Sunday, October 12, 2008

My Nigeria; My Texas

I just wrote an entire post based on an article I thought was written last week. I'm tired, blury eyed. It was not. It was written last year. The article is about gang violence in an "oil-drenched" city in Nigeria.

The thing is, I think what I had to say is not different. I've pasted the article at the end -- and isn't it awful when you predict something then realize you were looking at the past and predicted the truth...



Published: November 9, 2007

PORT HARCOURT, Nigeria — Rosemary Douglas has no connection to the oil business that pumps more than two million barrels of crude a day from beneath the swampy Niger Delta. But the violence surrounding it pierced her home in September anyway, when a bullet shattered her upper left arm as she napped with her 2-year-old daughter.
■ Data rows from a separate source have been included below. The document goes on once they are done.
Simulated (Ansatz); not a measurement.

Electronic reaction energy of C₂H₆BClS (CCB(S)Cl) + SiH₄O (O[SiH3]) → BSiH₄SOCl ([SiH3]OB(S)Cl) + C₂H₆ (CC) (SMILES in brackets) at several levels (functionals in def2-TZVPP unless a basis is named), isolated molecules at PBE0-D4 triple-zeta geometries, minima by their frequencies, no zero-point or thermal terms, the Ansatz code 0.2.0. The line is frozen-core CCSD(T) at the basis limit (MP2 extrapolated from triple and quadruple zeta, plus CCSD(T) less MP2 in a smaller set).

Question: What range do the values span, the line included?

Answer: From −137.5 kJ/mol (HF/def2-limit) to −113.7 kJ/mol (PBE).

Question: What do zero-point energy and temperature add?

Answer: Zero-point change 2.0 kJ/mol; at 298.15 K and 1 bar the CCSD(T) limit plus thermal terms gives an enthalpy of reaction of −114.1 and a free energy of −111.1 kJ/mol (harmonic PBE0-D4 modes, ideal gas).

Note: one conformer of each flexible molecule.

“I don’t know why this happened to me,” she said, grimacing in pain as she gave a bewildered account of the gunplay that has engulfed her neighborhood and much of this oil-drenched city. “I mind my own business.”

The violence that has rocked the Niger Delta in recent years has been aimed largely at foreign oil companies, their expatriate workers and the police officers and soldiers whose job it is to protect them. Hundreds of kidnappings, pipeline bombings and attacks on flow stations and army barracks have occurred in the past two years alone.

But these days the guns have turned inward, and open battles have erupted with terrifying frequency on the pothole-riddled streets of this ramshackle city. The origins of the violence are as murky and convoluted as the mangrove swamps that snake across the delta, one of the poorest places on earth. But they lie principally in the rivalry among gangs, known locally as cults, that have ties to political leaders who used them as private militias during state and federal elections in April, according to human rights advocates, former gang members and aid workers in the region.



It's an interesting article -- if you are so inclined... interesting too after reading earlier this week the news that MEND saved a number of hostages taken by thugs...

The thing is, that this is where the companies win. This is where the government begins to make cases of justification and warrant... as if it made invalid the claims, pleas, statements made by the forces that attacking the oil companies.

When people get down they get further down. There is no end to evidence for that.
I have a friend who just returned from a few weeks in service at the National Guard -- he was supposed to be guarding the house of the CEO of Exxon - he was supposed to report back with fancy furniture for me to write about.

But he went to guard the Exxon equipment instead -- in the middle of one of the worst communities in the US. The National Guard commander had to broker terms with the drug lord in order to keep peace while they were there -- it seems a lot of uniforms deter people from wanting to buy drugs...

He said that there, no body has to pay for their house -- but the women are prostitutes and the men are runners.

I didn't know there were places like that in the US.
I am beginning to learn about Nigeria.

It concerns me when there is no news.
And it concerns me when the news illustrates a point of view which will -- soon it seems to me (in my crystal ball...) -- be used to clamp down on the people who live there.

It concerns me that gas prices are way down. Because I am less motivated to find alternative.

I hate reading about Nigeria. I hate knowing that my way of life is such a cause of harm. Our way of life. Oil.